The impending shift of the U.S. Open tennis championships from the exclusive West Side Tennis Club to a public facility to be built on the site of the 1964 World's Fair in nearby Flushing Meadow has aroused many stuffy West Side members who long for the so-called "good old days."

"It used to be something to play on this court right here - we called it the 'cocktail court," said Butch Buchholz, holz, who was ranked No. 3 in the U.S. before turning pro in 1960.

Buchholz, now the commissioner of World Team Tennis, was seated on the flagstone terrace at the back of the Tudor clubhouse, looking out at several rectangular plots of grass that remain for the use of West Side's 1,000 members - untrodden upon by the two-week invaders of the Open.

"You'd play at 4 o'clock in the afternoon, and all you could hear was clinking glasses and babble," recalled Buchholz. "The players would go crazy, but the members said very condescendingly that if we didn't like it, we could leave."

It was a different time, before the great middle class became infatuated with tennis and top players became celebrities. The U.S. championships - the tournament only became the Open in 1968, when pros were admitted for the first time, ushering in the era of widespread interest in the sport - were played on 23 grass courts. The space was leisurely. Spectators could wander freely from court to court and, if they wished, sniff the flowers along the way.

It is not like that now. Since 1975, the tournament has been played on 12 artificial clay courts. Every year, attendance has grown. Facilities have become increasingly cramped. It is a battle to find a vantage point at an outside court when there is an interesting match going on. Forest Hills is noisy, congested, littered. People are rude. Gentility is a thing of the past.

"When the chlorophyll went out of the U.S. championships in 1975, transforming Forest Hills from a pretty pasture to a dustbin, the last of the romance went with it," wrote Bud Collins in the September issue of World Tennis magazine. "We should have known then that . . . Forest Hills was doomed as the site of the U.S. Open."

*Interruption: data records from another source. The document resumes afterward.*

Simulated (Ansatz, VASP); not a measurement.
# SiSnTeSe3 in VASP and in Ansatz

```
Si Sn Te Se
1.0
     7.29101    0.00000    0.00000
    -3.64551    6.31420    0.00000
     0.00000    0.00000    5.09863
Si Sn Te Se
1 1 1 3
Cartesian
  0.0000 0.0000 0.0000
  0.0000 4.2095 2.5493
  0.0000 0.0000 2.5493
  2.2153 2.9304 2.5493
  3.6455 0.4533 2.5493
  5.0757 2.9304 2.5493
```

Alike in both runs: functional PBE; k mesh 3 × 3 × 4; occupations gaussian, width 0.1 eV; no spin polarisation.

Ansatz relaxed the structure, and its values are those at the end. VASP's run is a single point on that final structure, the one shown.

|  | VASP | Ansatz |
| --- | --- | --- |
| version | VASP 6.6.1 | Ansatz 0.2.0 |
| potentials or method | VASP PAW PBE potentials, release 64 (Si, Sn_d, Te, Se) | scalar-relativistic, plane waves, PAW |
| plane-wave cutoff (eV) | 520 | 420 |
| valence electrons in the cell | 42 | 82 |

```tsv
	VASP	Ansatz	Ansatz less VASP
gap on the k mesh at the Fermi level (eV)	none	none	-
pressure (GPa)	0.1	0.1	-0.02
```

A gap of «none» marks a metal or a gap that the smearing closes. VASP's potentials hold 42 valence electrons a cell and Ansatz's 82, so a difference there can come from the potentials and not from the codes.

Early this year, W.E. (Slew) Hester - a Mississippian who, in his brief tenure, has proved himself the most dynamic U.S. Tennis Association president in recent memory - announced that the Open would move to Flushing Meadow in 1978. Construction problems could delay the move until 1979, but the decision to abandon Forest Hills was irrevocable.

Hester had lost patience with the dinosaurs who run West Side. They have been dragging their feet for years as the tennis world passed them by.

For West Side's share of the Open revenues - "between $250,000 and $450,000 last year, depending how you do your accounting, plus some capital improvements we financed," according to Hester - the USTA wanted co-operation in renovating the stadium, increasing seating capacity and modernizing the physical plant at the club.

A new regime at the Open had made improvements for public comfort - better catering, more toilets, less carnival activity under the stadium - and now it was time to rebuild the grounds before they split at the seams. West Side responded with no vision, only indecision.

And so, while the West Side board of governors snoozed like Rip Van Winkle, Hester made a deal with the City of New York to build a $6.1 million facility on 16 1/2 acres of city-owned land in Flushing Meadows Park.

Louis Armstrong Stadium is already there (it was built as the Singer Bowl for the World's Fair) and current plans are to enlarge it by 12,000 seats to be capacity of 20,840 - 6,000 more than can fit in the 54-year-old horse-shoe at West Side.

Another stadium, seating 7,000, will surround a second show court. Seven additional hard-surface courts, all lighted, will have stands for 1,200 people each. This will be the portion used for the Open, but there will be some 20 more outdoor and eight indoor courts for year-round use.

The site is adjacent to Shea Stadium and will have parking space for 8,300 cars.There are subway and Long Island Railroad stations nearby allowing easy access by public transportation.

The agreement Hester signed calls for the USTA to build the "racket park," own and operate it for 15 years, and then turn it over to the city. The facility will be open to the public year-round, with revenue from court rental and concessions plus gate receipts from the Open paying the costs of construction and maintenance.

Today, some of the officers of the West Side Tennis Club, who have never battled their way to see a match here, who think they are still living in the world of F. Scott Fitzgerald, held a press conference.

They publicly wailed and bemoaned their misfortune in losing America's premier tennis tournament, saying that losing the Open was a blow to their community - a community they have embraced only when it was convenient, whose citizens they have welcomed only when they had proper credentials. (Of West Side's 1,000 members, none are black and few are Jewish.)

"When the Open comes to Forest Hills, it comes to a friendly environment," said William McCullough, West Side's chairman for the Open. "Now let's talk about moving from a friendly, cooperative environment, something that has gone for 50 years uninterrupted, with complete success, going to an unknown . . .

"The people of Corona, 95 per cent are Negro . . . I say this: that when they move from here to a park, they are going to find that they will have not only trouble in making tennis fans come, but in getting the community to work with them . . . The people of the community want the Open to stay here."

Arthur Ashe said, charitably, "I'd like to talk to Mr. McCullough to see if he really meant what he said, but I'd say at first glance that his remarks were institutionally racist."

West Side president Lindley Hoffman, who seems unaware that scenes on the outside courts during last week's early rounds resembled "Day of the Locust" more than "The Great Gatsby," said that, "We're not convinced the move represents progress."

One suspects that the West Side Tennis Club's board would not recognize progress if it rumbled down Queens Boulevard in a moon buggy.